Skip to content

fix(agent): make agent /tmp tmpfs size configurable via AGENT_TMP_SIZE (#1231)#1233

Open
dolho wants to merge 1 commit into
devfrom
fix/1231-agent-tmp-size-configurable
Open

fix(agent): make agent /tmp tmpfs size configurable via AGENT_TMP_SIZE (#1231)#1233
dolho wants to merge 1 commit into
devfrom
fix/1231-agent-tmp-size-configurable

Conversation

@dolho

@dolho dolho commented Jun 16, 2026

Copy link
Copy Markdown
Contributor

Problem

Agent containers mount /tmp as a hardcoded 100 MB noexec,nosuid RAM-backed tmpfs (capabilities.py). It fills easily — e.g. leftover gh CLI install artifacts (~38 MB) plus normal scratch. Once full, every /tmp write fails with No space left on device, including git's commit scratch, so autonomous scheduled runs "complete" but silently fail to persist (commit/push). Because the size was a literal, operators couldn't tune it without a code change + base-image rebuild. Fleet-wide (base image).

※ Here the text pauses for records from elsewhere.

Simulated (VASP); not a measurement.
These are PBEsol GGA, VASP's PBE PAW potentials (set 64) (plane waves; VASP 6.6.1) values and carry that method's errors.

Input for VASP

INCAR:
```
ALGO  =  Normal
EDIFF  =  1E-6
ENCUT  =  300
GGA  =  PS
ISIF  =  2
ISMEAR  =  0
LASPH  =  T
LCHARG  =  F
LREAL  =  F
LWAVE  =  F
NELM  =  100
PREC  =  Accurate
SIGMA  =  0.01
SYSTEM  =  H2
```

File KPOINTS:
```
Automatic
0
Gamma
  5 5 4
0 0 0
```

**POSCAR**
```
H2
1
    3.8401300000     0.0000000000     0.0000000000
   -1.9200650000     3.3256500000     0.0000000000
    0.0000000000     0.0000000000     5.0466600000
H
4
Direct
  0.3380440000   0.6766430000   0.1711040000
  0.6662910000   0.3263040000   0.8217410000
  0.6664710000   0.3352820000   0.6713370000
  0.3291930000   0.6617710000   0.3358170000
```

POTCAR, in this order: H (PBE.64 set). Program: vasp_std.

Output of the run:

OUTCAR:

#1098 already redirects $TMPDIR-honoring tools off /tmp, but install scripts that hardcode /tmp (the gh case) bypass it and still exhaust the cap.

Fix

  • capabilities.pyAGENT_TMPFS_MOUNT size is now read from AGENT_TMP_SIZE (env on the backend service, which builds the agent mount spec), default 512m, validated ^\d+[mg]$ with empty/invalid → default. noexec,nosuid stay hardcoded — only size is configurable, and it stays bounded (tmpfs counts against the agent memory cgroup). Single source of truth → create (crud.py) and recreate (lifecycle.py) can't drift.
  • Wire AGENT_TMP_SIZE=${AGENT_TMP_SIZE:-512m} on the backend service in both docker-compose.yml and docker-compose.prod.yml; document in .env.example.
  • architecture.md Container Security — note the now-configurable size.
AGENT_TMP_SIZE result
unset / "" / 512 / 512Mi / 0.5g → default 512m
256m, 2g, 1G → used (1G1g)

Acceptance criteria

  • size from AGENT_TMP_SIZE, default 512m, single source of truth (capabilities.py)
  • noexec,nosuid remain hardcoded — only size configurable
  • value validated (^\d+[mg]$); empty/invalid → default (never broken/unbounded)
  • documented in .env.example + both compose files
  • Container Security section of architecture.md updated
  • deploy-time: verify inside a freshly recreated agent with df -h /tmp (mount specs are creation-time — existing agents pick up the new size on recreate, not restart)

Verification

tests/unit/test_1231_agent_tmp_size.py — default / valid m,g / case-fold / invalid→default / security-flags-never-dropped. Full unit run 22 passed (new + existing test_capability_set). Both compose files parse with AGENT_TMP_SIZE present; py_compile clean.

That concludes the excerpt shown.